Constantly thinking, continuously processing, wondering, waiting - always growing not knowing but living by trust - hoping
I love watching the stampede (mostly the bucking horses and kicking bulls). I cheer for the horses and bulls to buck the crap out of the riders and toss them off before the horn. I love it!
I can feel my father in me. I feel like him from time to time like he's the one speaking, not me even though I hear myself saying the words. I feel like his mannerisms are coming through me even though I'm the one moving. It's really weird.
My church closed 6 months ago. Some relationships I thought were gone have resolidified themselves. Some friends I thought were friends have proven not so. I'm at a good place - settled & satisfied with what was & is.
I've been feeling my way through continuous life change as a result of an ongoing shift in my thinking. I'm certain I will not lead nor be a member of an organized church again in my life. It's not where my heart or head are.
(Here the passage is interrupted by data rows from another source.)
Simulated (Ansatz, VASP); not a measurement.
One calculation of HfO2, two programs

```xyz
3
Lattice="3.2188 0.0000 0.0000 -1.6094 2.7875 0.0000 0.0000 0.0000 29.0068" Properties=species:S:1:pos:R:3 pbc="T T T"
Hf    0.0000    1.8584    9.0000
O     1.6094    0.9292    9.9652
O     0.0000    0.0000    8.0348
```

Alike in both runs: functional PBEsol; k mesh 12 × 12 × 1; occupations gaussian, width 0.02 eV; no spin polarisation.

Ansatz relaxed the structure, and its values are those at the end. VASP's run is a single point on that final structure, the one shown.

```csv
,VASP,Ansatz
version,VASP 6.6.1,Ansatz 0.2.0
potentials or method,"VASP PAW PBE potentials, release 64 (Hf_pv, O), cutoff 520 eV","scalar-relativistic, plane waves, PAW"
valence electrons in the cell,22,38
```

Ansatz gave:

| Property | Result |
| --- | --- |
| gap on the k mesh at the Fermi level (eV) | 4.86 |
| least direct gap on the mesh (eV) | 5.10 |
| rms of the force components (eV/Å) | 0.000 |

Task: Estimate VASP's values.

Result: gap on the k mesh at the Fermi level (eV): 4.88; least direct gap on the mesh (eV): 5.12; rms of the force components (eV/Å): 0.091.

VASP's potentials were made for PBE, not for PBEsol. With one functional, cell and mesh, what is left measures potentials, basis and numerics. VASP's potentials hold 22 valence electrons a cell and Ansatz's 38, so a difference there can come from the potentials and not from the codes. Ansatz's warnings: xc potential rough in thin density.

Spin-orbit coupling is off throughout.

I've been working at Starbucks for the last 4 months on a part time basis. Among the benefits of being in my community, working alongside my neighbours and making new friends - it further gets me thinking on paid 'professional' clergy & the priesthood of all believers.
I look at & play with my kids sometimes thinking and feeling like a kid myself. Do we ever really grow up or do our body's just change & get bigger? Sometimes it seems like the latter.
a light through the noise
5 days ago
2 comments:
You rock, buddy. Looking forward to connecting in September.
Thanks Mike - can't wait to spend some time together in Sept!